[Python-ideas] Support WHATWG versions of legacy encodings

Mon Jan 29 00:13:50 EST 2018

Sorry for the long delay.  I had a lot on my plate at work, and was
spending 14 hours a day sleeping because of the flu.  "It got better."

Rob Speer writes:

 > I don't really understand what you're doing when you take a
 > fragment of my sentence where I explain a wrong understanding of
 > WHATWG encodings, and say "that's wrong, as you explain". I know
 > it's wrong. That's what I was saying.

Sure, but you're not my entire audience: the part I care most about is
the committers.  I've seen proposals to "fill in" seriously made in
other contexts, I wanted to agree that's wrong for Python.

 > In this pseudocode that implements a "whatwg_error_mode", can you describe
 > what the Python code to call it would look like?

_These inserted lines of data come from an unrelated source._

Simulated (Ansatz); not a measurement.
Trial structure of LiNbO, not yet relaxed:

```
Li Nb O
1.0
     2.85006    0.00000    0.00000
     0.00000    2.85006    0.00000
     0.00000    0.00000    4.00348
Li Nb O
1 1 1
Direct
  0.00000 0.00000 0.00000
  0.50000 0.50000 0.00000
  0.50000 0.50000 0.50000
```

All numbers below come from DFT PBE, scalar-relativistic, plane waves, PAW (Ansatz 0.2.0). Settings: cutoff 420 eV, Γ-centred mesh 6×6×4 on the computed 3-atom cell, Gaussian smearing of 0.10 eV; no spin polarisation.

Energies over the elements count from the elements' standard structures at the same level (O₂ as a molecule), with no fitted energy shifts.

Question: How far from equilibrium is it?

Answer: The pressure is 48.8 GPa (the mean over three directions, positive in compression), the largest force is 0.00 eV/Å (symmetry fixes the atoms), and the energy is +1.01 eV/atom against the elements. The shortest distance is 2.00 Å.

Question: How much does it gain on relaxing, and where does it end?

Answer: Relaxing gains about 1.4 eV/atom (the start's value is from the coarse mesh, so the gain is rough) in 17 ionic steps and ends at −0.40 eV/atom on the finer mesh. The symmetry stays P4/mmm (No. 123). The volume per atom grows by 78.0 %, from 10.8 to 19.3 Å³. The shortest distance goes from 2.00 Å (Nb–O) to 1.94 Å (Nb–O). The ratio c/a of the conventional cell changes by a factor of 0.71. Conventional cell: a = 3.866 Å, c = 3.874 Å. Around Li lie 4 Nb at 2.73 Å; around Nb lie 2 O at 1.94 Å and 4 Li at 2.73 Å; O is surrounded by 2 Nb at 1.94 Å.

There isn't any Python code that calls it.  It's an error handler,
like 'strict' or 'surrogateescape', and all the functions that call it
are in C.

 > Does every call to .encode and .decode now have a
 > "whatwg_error_mode" parameter, in addition to the "errors"
 > parameter? Or are there twice as many possible strings you could
 > pass as the "errors" parameter, so you can have "replace",
 > "replace-whatwg", "surrogateescape", "surrogateescape-whatwg", etc?

It would be the latter.

I haven't thought about it carefully, but what I would likely do is
define a factory function taking an encoding name (str), an error
handler name, and a bytes-str mapping for the exceptional cases like
windows-1255 where WHAT-WG enhances the graphic repertoire, and
returns a name like "whatwg-windows-1255-fatal".  Internally it
would

1.  Check if the error handler name is 'fatal' or 'strict', or 'html'
    or 'xmlcharrefreplace' ('strict' and 'xmlcharrefreplace' would be
    used internally to the factory function, the registered name would
    be 'fatal' or 'html').  'replace' has the same semantics in Python
    and in WHAT-WG, and other error handlers 'backslashreplace',
    'ignore', and 'surrogateescape' would be up to the programmer to
    use or avoid.  They'd go by their Python names.  Alternatively we
    could follow the strict WHAT-WG standard and not allow those, or
    provide another argument to allow "lax" checking of the handler
    argument.
2.  Check if the name is already registered.  If so, return it.
3.  Otherwise, def a function that takes an Unicode error and a
    mapping that defaults to the one passed to the factory, and
    a.  passes C0 and C1 control characters through, else
    b.  returns the mapped value if present, else
    c.  passes the Unicode error to the named error handler and
        returns what that returns
4.  Register the new handler with that name, and return the name.

You would use it like

handler = factory('windows-1255', 'html', [(b'0x00', '\Udeadbeef')])
b'deadbeef'.decode('windows-1255', errors=handler)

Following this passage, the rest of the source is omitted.